My current principal is wonderful, though. The weekly meeting is schduled for after school Friday at 3:15, and she starts the meeting at precisely 3:15 according to the school clock system (all the clocks are sychronized to the second, I have no idea how). Early in the school year, we occasionally would have meetings that lasted maybe 5 minutes and had stragglers showing up for the meeting after it ended.
Students in my classes learn very quickly not to be late. It's not just tardies, which I give out very consistently. We sometimes have a two minute quiz; a paper left on their desks before classes begin, timed beginning with the tardy bell and over precisely two minutes later. When it's a lecture day, the lecture begins the moment the tardy bell finishes ringing. I tend not to get any late students after about the first two to three weeks of school.

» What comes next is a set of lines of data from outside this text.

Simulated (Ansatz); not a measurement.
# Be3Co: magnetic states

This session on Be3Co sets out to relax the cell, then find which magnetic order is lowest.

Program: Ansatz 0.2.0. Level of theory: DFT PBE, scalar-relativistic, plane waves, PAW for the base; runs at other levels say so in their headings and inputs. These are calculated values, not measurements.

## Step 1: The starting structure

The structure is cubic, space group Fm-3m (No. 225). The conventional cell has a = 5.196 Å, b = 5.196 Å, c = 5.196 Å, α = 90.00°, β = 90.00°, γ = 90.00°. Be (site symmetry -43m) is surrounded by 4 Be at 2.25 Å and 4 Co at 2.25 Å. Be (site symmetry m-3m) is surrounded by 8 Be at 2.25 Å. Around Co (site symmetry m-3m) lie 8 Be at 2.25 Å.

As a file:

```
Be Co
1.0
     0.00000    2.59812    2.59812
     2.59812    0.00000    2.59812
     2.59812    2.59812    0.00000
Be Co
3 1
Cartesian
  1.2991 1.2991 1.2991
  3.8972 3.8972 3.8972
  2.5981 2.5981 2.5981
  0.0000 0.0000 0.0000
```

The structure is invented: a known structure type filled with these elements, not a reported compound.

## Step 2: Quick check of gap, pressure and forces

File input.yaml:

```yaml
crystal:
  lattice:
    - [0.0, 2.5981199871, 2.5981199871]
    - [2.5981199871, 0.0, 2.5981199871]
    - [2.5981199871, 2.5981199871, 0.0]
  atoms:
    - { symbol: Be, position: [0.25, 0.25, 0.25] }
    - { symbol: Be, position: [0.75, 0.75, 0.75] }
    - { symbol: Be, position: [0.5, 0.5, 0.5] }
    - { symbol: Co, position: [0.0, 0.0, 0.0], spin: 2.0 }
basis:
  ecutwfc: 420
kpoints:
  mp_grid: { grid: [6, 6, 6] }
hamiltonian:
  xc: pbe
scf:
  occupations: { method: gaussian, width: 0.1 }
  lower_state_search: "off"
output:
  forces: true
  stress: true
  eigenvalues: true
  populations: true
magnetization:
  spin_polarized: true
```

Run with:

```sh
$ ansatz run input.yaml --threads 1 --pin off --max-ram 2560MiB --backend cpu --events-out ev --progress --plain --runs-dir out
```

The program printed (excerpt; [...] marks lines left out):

My comics discussion group is always on time. It starts at 4:30 Wednesday afternoon, and the last to arrive is usually some 5 minutes early. Partly that's because it's my group and I run it like one of my classes, starting at 4:30 even if someone's running late.
The point is that, yes, the person who is habitually late is most responsible on the individual level, but in a professional/formal setting, whoever is running things has to hold people accountable for being on time or they will be the ones determining when things start. By not expecting and enforcing a reasonable standard, the leader is abdicating some of his power and responsibility.